There has been a lot of dis­cus­sion lately over the rel­a­tive merit of open vs. closed (or inte­grated) approaches to user expe­ri­ence in con­sumer elec­tron­ics, mobile devices, and com­put­ing in gen­eral. But lost in the debate is the ques­tion of what per­spec­tive peo­ple are tak­ing: there are really two con­ver­sa­tions hap­pen­ing here but they are treated as one. And the posi­tion peo­ple take is largely dic­tated by whether they are argu­ing on behalf of the end users or on behalf of the developers.

User cen­tric

One of the big news items in the tech­nol­ogy world was the 5 minute tirade Steve Jobs recently unleashed against Google and its Android mobile oper­at­ing sys­tem. The rel­e­vant part that is key to the whole dis­cus­sion, in my view is the following;

We think the open vs. closed is just a smoke­screen to try and hide the real issue, which is: What’s best for the cus­tomer? Frag­mented vs. inte­grated. We think Android is very very frag­mented and becom­ing more frag­mented by the day.

To Jobs, the cus­tomer is key. So, in his view, and in the view of most peo­ple who sup­port the approach Apple is tak­ing, com­plete inte­gra­tion is the key to success.

This is a view that excuses any deci­sion by the prod­uct mak­ers as long as it keeps the cus­tomer happy. A few months ago, I alluded to Apple pro­vid­ing a Disney-fied ver­sion of the com­put­ing world:

… Steve Jobs, largest Dis­ney share holder. The net result is that the Apple leader has now learned to turn his com­pany into the new Dis­ney, bring­ing safe prod­ucts to the masses in a highly ster­il­ized envi­ron­ment that may not appeal to all.

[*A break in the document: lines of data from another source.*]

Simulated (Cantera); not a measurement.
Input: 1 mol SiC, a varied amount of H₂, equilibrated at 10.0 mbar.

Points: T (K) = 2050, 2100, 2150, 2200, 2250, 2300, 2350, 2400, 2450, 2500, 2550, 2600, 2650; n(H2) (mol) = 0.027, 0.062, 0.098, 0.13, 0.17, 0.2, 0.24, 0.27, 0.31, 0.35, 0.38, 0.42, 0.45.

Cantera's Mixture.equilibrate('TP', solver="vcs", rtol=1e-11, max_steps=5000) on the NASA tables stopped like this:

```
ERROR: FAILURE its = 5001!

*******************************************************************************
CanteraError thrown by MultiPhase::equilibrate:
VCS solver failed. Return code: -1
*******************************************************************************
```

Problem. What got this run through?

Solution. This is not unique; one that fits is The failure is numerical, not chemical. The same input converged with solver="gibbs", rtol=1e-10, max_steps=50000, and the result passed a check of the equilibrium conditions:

And a Dis­ney­world ver­sion of com­put­ing is OK for most peo­ple. Most peo­ple love the magic king­dom but, for a por­tion of the pop­u­la­tion, Dis­ney world is a place you visit, not one you live in.

To Apple and its sup­port­ers, the end user of a prod­uct is the cen­tral point and the prod­uct cre­ator (in this case, Apple and Steve Jobs) has all rights over the direc­tion of the prod­uct as long as it ben­e­fits the cus­tomer. This leads to a mil­lion lit­tle deci­sion that add or remove com­po­nents and fea­tures of a prod­uct to cre­ate an all-encompassing offering.

Some of the deci­sions lead to truly amaz­ing leaps for­ward while oth­ers get more con­tro­ver­sial. And there is a high level of intel­li­gence to most of the deci­sions that go into mak­ing Apple prod­ucts but while Apple devices are intel­li­gently designed, nature isn’t.

And that’s where dif­fer­ences start being highlighted.

Devel­oper centric

The devel­oper world takes a view that is almost bio­log­i­cal when it comes to how soft­ware should evolve. From the very men­tion of ecosys­tems, to the way soft­ware ought to evolve, peo­ple who believe in the long term health of the indus­try as a whole argue that diver­sity always wins over integration.

In the developer-centric view, open­ness is an essen­tial com­po­nent because when every­thing can be seen, when trans­parency rules the land, then mis­takes get cor­rected more quickly and the best code wins. The devel­op­ers point to how evo­lu­tion works in nature and to the works of Dar­win on nat­ural selec­tion to high­light how the best code nat­u­rally gets selected from the wide diver­sity of offerings.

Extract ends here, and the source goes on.